While world leaders gather at the UN Climate Conference (COP30) in Belém, in northern Brazil, the Landless Workers’ Movement (MST) is presenting its own proposals to confront the climate crisis, and the capitalist model it argues is behind it. The People’s Summit, an autonomous event organized by grassroots movements from 62 countries, runs from Wednesday (12) to Sunday (16) alongside the official COP.

In an interview with Radio BdF, MST national leader Ayala Ferreira said the movement sees popular agrarian reform and agroecology as concrete paths toward transformation. “Popular agrarian reform is both a necessity and a solution when we talk about confronting the environmental crisis, the capitalist system, and global warming,” she said.

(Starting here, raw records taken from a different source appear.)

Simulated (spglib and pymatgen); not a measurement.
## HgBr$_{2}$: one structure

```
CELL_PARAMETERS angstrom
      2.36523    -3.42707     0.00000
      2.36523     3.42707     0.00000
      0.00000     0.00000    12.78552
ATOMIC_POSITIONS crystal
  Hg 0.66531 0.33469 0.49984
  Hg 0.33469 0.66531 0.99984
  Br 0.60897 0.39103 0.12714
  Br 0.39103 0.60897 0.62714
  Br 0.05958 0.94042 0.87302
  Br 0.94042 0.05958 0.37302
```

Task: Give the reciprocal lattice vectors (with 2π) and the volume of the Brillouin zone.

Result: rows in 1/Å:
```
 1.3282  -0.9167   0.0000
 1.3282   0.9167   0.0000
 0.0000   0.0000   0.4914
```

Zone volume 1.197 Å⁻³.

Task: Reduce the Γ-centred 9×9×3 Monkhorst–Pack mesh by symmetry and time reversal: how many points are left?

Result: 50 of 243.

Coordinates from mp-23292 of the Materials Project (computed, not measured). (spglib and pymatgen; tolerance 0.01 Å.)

Ferreira emphasized that rural communities have long developed practices of resistance rooted in land democratization and agricultural methods aligned with the limits of nature. She added that MST will bring to the COP “the voices of our rural comrades” and examples of settlements that have become models in environmental restoration and healthy food production.

The movement’s activities during the week include fairs, seminars, and field visits to agrarian reform settlements, as well as participation in the “barquiata”, a riverboat protest marking the start of popular participation at the COP, and the March for Climate and Solidarity Among Peoples, scheduled for Saturday (15). Around 1,300 MST members are expected to take part.

“We will present our national plan to plant trees, produce healthy food, and strengthen education and rural culture,” Ferreira said. “We want to show that the countryside is a territory of life, not of the destructive logic of capitalism.”

The MST will also set up a ‘resistance front’ at the Federal University of Pará (UFPA), featuring agrarian reform products and debates on food sovereignty. Visitors will be invited to take part in the ‘paths of agroecology’, a series of immersion activities in nearby settlements.

“Belém will become a melting pot of good practices, good experiences, and powerful encounters,” Ferreira said. “We will make history at COP30 with the largest popular participation ever seen at a climate conference.”